At the start of Trump’s presidency, we were lectured on the independence of the judiciary and the independence of the FBI. We were told over and over again that everything under the sun had to be independent from Trump. There are at least twenty-seven agencies that qualify as “independent.” The rest fit squarely into one branch of government or another.
These entities derive their authority from either congress or the executive and therefore cannot be independent. As extensions of one of the two branches’ authority, they are limited by the constitutional restraints on said branches’ power. Congress cannot maintain an agency that has executive powers. And the president cannot create an agency with legislative powers. Therefore, the function of the agency determines to whom the agency answers.
The judiciary is independent in that it is its own branch of government, but it is inferior to the executive and the legislative branches. The FBI is not independent because it is an executive function. And while those twenty-seven agencies were specifically designed to be insulated from the political branches, Senator Feinstein is adding another entity to this list of supposed “independent” agencies.
The Department of Justice.
“The Justice Department is not an arm of the White House. The Justice Department is independent and serves the American people. Its job is to follow the facts and the law. Law enforcement investigations must be initiated and carried out free from political interference.”
I just don’t know where she comes up with this stuff.
The Office of Attorney General is one of the oldest executive cabinet positions. Though, as the DoJ’s website points out, The Attorney General’s role was substantially smaller than it is today. It represented the interests of the United States Federal Government before the Supreme Court. The Judiciary act of 1789 created the office of Attorney General.
The statute reads, “And there shall also be appointed a meet person, learned in the law, to act as attorney-general for the United States, who shall be sworn or affirmed to a faithful execution of his office; whose duty it shall be to prosecute and conduct all suits in the Supreme Court in which the United States shall be concerned, and to give his advice and opinion upon questions of law when required by the President of the United States, or when requested by the heads of any of the departments, touching any matters that may concern their departments, and shall receive such compensation for his services as shall by law be provided.”

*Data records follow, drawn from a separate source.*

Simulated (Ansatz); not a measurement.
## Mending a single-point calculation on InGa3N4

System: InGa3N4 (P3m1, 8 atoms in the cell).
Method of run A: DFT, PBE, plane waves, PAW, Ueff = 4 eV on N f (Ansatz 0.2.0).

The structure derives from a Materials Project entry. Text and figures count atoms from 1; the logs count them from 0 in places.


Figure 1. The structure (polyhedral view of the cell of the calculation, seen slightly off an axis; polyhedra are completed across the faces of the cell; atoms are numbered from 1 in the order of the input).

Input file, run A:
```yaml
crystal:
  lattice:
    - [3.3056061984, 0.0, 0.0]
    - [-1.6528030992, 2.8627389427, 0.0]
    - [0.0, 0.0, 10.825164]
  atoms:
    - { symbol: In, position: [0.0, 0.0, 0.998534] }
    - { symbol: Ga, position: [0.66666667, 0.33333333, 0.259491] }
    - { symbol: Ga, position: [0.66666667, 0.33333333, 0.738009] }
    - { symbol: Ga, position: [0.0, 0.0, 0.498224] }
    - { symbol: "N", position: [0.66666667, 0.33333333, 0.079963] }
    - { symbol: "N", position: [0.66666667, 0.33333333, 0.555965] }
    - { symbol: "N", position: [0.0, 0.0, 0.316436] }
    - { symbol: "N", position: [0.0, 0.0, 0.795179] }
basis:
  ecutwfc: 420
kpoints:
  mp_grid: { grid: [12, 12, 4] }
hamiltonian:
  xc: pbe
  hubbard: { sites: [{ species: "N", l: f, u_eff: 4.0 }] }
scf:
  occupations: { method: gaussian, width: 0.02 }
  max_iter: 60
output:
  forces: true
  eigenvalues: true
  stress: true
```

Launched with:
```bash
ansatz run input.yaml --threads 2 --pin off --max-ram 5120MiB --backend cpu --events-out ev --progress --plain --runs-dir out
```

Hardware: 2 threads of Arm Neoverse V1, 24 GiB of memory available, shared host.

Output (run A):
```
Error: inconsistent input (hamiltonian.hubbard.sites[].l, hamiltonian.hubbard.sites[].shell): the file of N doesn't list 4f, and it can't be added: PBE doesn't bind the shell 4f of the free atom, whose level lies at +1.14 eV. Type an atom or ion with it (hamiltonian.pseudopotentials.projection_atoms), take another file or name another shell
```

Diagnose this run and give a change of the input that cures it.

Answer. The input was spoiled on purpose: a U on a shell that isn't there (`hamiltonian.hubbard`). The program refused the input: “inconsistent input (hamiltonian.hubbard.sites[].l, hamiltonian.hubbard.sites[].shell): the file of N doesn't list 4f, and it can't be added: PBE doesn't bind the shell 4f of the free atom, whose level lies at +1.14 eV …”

Less than a hundred years later, congress expressly placed the Attorney General and the newly formed Department of Justice under the auspices of the Executive Branch.
Is Senator Feinstein’s point sufficiently debunked?
If it’s not, we can infer that every executive department is not independent based solely on the structure of the executive branch.
In Federal 69, Hamilton says that the executive authority is to be vested in a single magistrate.
In Federal 70, Hamilton urges for the creation of an “energetic executive.” His call for a singular and an energetic executive is premised upon the notion that “decision, activity, secrecy, and dispatch, will generally characterize the proceedings of one man in a much more eminent degree” than in cases where the executive is not singular. He posits several scenarios where this unity of command (characterized by the aforementioned qualities) is jeopardized. The first is the existence of multiple executives. The second is the existence of a single executive bogged down by dependence on another’s authority. He says “this unity may be destroyed in two ways: either by vesting the power in two or more magistrates of equal dignity and authority; or by vesting it ostensibly in one man, subject, in whole or in part, to the control and co-operation of others, in the capacity of counsellors to him.”
Senator Feinstein wants a system where the executive cannot exercise his authority without getting permission from subordinate departments. She says that the DoJ serves the American people. She’s right. It does serve the interests of the American people because the people elected Donald Trump to serve as the executive, whose job, interestingly enough, is to enforce the law.